HTY puts on a fun show for kids
By JOSEPH T. ROZMIAREK
Special to The Advertiser
The annual Honolulu Theatre for Youth play for preschoolers is a charming and goofy little romp about making and keeping friends.
Created and directed by Daniel A. Kelin II, "Keiko and Louie" is a collaborative creation with an improvisational feel aimed at ages 2 through 5. Without much of a script, it engages its young audience by repetition, participation and a willingness to be driven by its "creative inner toddler."
All kids — even those who don't yet read — love to pretend and to act out stories. Kelin's goal in creating the piece was to avoid pandering and to create something that would be important to them. And what could be more important than having friends?
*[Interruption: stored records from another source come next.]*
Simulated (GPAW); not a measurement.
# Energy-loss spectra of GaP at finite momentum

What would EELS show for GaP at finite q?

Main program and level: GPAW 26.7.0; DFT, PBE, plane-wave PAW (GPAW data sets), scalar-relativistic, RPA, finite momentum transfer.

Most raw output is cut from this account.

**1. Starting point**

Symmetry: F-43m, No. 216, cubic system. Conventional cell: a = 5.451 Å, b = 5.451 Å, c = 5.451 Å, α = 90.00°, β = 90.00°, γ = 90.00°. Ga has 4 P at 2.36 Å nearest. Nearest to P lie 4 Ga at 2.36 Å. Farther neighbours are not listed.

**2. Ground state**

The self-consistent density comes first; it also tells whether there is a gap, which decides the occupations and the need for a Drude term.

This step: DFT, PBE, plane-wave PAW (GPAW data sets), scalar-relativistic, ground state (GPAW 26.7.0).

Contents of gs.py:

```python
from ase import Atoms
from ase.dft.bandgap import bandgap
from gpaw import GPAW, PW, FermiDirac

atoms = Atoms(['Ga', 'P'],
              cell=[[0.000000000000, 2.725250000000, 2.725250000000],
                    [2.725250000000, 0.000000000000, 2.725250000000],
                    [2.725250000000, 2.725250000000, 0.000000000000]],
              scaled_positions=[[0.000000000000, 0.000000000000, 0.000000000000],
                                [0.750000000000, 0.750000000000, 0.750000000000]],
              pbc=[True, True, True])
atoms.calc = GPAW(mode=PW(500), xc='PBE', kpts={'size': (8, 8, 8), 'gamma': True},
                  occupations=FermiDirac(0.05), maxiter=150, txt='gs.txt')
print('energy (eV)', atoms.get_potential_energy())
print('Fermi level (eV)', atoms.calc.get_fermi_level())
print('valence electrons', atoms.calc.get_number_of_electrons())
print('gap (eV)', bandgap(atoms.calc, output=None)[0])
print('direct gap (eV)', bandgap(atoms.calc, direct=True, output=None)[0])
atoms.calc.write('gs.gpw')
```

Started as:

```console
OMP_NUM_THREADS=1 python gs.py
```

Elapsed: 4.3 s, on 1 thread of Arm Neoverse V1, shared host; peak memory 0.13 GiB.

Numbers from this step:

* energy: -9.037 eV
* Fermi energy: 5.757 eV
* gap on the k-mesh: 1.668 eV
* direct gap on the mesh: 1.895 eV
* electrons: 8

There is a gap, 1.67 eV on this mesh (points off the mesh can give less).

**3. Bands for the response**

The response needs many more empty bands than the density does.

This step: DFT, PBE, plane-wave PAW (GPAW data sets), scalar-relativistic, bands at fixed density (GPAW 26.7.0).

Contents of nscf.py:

The protagonists are a couple of charmers learning social skills at day care.
Louie, played by Jordan T. Savusa, is a fascinating mixture of contrasts. Take Savusa's hulking linebacker physique, give him a trailing nap blanket and the frightened squeak of a preschool newbie, and you've created a compelling character.
Keiko, played by Michelle Y. Hurtubise, is an outgoing Miss Congeniality, twisting her pigtails, tugging at her smock, and spontaneously collecting new friends.
The HTY company actors have live theater and improvisational comedy credentials and an obvious willingness to explore their preschool side. That combination works well at sustaining focus for an otherwise wiggly audience.
They get things going with a long hide-and-seek prologue and neatly drill the kids in a physical refocusing exercise that comes in handy whenever things get a little too loose later on.
They also encourage the kids to chant along in repeating the simple phrases that set up and build on the minimal story line:
"Keiko ties her shoe.
"Keiko ties her shoe and hops around the room.
"Keiko ties her shoe and hops around the room and falls down on her kitty cat."
Out of this come the vignettes that develop the friendship thesis. Keiko and Louie meet, they play, and they have their first argument when Keiko promotes a new toy to the position of "best, best friend" ahead of Louie.
The tragedy is momentarily real, but not long lasting.
When the prepared stories end, the kids are invited to shout out ideas for new ones, testing the cast's improvisational skills. Lastly, Savusa and Hurtubise process the experience to nail down the show's main points and conduct an oral customer satisfaction survey.
Results indicate the kids learned something and had a great time.